My Experience With Private Student Loans in College
I attended college out of state and did not have enough to cover the out-of-state tuition when I was earning my undergraduate degree. Since I did not have a parent that would take on a Parent PLUS loan, my college financial aid office offered me a private student loan, which was called a Signature Student loan. I was told that the interest rate would be variable and that it would be higher than the Stafford loans. Faced with the possibility of having to quit school, I took the Signature Student loan that semester, and the next two as well.
I wish someone had warned me against those private student loans. Their higher interest rate is not the only bad part about them.
Private Student Loan Interest Rates and Consolidation
As of January 2011, the current rate on my private student loans is 9.5% while my consolidated Stafford loans are 2.65%. I attempted to consolidate my private student loans a few years ago with no success. Apparently it can be done, but only if you have a top tier credit score and pay a fee for the consolidation.

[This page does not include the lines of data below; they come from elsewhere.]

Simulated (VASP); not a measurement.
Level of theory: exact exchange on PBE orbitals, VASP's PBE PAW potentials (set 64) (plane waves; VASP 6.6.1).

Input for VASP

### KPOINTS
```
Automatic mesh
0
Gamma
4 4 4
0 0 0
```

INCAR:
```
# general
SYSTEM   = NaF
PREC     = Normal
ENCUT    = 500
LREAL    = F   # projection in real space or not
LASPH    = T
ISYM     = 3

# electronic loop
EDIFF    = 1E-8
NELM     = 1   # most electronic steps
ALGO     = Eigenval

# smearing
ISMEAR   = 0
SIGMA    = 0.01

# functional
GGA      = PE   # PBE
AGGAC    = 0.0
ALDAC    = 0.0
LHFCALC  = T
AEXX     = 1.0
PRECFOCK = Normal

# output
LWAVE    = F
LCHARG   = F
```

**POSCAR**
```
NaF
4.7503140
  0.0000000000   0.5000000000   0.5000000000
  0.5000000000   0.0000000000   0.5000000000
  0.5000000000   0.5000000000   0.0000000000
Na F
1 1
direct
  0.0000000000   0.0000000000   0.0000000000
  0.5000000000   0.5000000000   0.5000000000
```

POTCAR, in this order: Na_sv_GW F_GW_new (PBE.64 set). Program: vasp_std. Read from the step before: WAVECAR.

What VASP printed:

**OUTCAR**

Overall, you end up paying a LOT more in the long run for your private loans. And honestly, they were just not worth it. It would have been better for me to only go to school part time and take longer to get my degree instead of going full time and having to take out these extra loans.
No Deferment for Private Student Loans
When I started graduate school, I expected my private loans to go into in-school deferment like my other student loans. They did not. When I called Sallie Mae about this “error” I was informed that I could pay a fee, which was around $200 if I recall correctly, to temporarily stop the payments but that there was no in-school deferment for these loans.
I also cannot change the payment plan, get a hardship deferment or forbearance or get a temporary stop in payment for being unemployed. All of these things can be done with my Stafford loans. In fact, the only positive to private student loans is that you can get rid of them in a bankruptcy, if you are unfortunate enough to find yourself in that type of financial situation. With Stafford loans, you cannot get rid of them in a bankruptcy.
Avoid Private Student Loans If You Can
If you are ever offered a private student loan by your college financial aid office, do what I should have done – get an extra job to pay your tuition, even if you have to go to school half-time or put it off for a semester. Otherwise, you'll be like me – watching your student loan interest rate and hoping that it stays below 10%.